President's Message

New year, renewed commitment by Charles Steger '69

At the start of each academic year, the Virginia Tech community takes great pleasure in welcoming to campus our newest faculty, staff, and students. This year's group has brought to the university an especially keen promise of accomplishment and success.

Despite the daily array of challenges confronted by institutions of higher education nationwide, Virginia Tech remains most fortunate. We lay claim not only to an outstanding faculty renowned for its innovative research and quality teaching, but also to a resourceful, talented staff dedicated to the highest service--without which our faculty could not be as effective. Expressed in decidedly more pedestrian terms, one hand feeds the other.

students on campusWe have entered this academic year with renewed commitment both to our public land-grant mission of teaching and learning, research, and outreach and to our university motto Ut Prosim (That I May Serve). Having acknowledged in our recently approved Principles of Commitment "those aspects of our legacy that reflected bias and exclusion," we move forward as a community with a heartfelt intent to embrace, not exclude, each and every one of our university's members.

We take particular pride in our new teaching appointments that have resulted in the most diverse faculty in the university's history, including a greater than 10 percent increase in the number of African Americans in the tenured and tenure-track ranks at Virginia Tech. We look to these new faculty members, as well as to our already established professors, to help us reach our goals in research, educational superiority, and diversity.

Along with our new faculty campus-wide, the College of Engineering is now under the leadership of a new dean, Richard Benson, whose prior post was department head of mechanical and nuclear engineering at Penn State University. With Benson at the helm, we anticipate that the college will continue its ascent among the nation's very best.
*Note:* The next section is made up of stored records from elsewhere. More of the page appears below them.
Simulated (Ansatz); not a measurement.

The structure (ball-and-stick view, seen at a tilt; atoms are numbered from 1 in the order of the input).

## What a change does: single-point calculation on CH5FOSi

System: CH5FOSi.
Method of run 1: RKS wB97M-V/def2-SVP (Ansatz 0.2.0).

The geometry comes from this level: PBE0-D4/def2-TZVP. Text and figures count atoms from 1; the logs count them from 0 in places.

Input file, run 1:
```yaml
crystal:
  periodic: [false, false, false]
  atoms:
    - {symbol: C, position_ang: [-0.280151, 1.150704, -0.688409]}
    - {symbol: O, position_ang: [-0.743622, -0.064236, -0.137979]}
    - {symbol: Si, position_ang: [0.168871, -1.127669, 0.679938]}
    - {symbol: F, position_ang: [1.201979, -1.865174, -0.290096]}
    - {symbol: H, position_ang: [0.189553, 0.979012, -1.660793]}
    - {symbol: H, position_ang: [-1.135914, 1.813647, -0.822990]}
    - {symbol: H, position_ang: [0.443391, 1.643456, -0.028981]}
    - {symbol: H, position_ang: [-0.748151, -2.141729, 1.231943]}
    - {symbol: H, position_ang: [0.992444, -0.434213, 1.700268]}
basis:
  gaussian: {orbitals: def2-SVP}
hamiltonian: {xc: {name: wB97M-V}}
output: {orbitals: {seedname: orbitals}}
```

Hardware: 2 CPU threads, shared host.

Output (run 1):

Another significant appointment on campus is the university's new Vice President for Student Affairs Zenobia L. Hikes, who came to us from Spelman College in Atlanta, where she was vice president for students affairs and dean of students. Hikes, who earned an Ed.D. in educational leadership, administration, and policy from the University of Delaware, has taken responsibility for 14 university departments with an annual budget of $66 million and 970 employees.

A certified mediator and graduate of The Ohio State University College of Law, Kevin McDonald has assumed duties as Virginia Tech's new director of the Office for Equal Opportunity. Formerly the associate director for compliance and conflict resolution in the Office of Equal Opportunity and Affirmative Action Programs at The Johns Hopkins University in Baltimore, McDonald brings to Virginia Tech a great deal of experience with sexual harassment and discrimination prevention training programs and mediation services.

To complement our progressively more diverse faculty and staff, we have welcomed into our fold the university's brightest students yet. A visible testament to Virginia Tech's first-rate faculty and staff is our ever-growing reputation among the nation's most sought-after young minds. Admission to Virginia Tech has become increasingly competitive as the university's quality, dedication to innovation, and results have continued to flourish.

The entering freshman class, the university's 133rd, is the most qualified group of students in school history. Of the 17,687 students who applied to the university, 5,187 were enrolled. Hailing from 43 states and 27 countries, Virginia Tech's Class of 2009 has an average GPA of 3.72, up from last year’s 3.67, and an average SAT of 1204, up from 1201. [For more about the Class of 2009, see News & Research.]

As always, I am most certain that Virginia Tech's faculty, staff, and students will persist in their efforts to anticipate new opportunities and forge new ground, both in their research and in the classroom. It's no surprise that a great deal of our efforts here would not be possible without the ongoing support of our dedicated alumni and friends, perhaps our most treasured resource. We must all take part in providing for the health of Virginia Tech, which includes the ongoing investment of our time and energy into our university. I have little doubt that we shall continue to take the correct actions today to ensure our well-being tomorrow.

I hope you'll have occasion to join me in giving our newest students, faculty, and staff members the warmest welcome possible.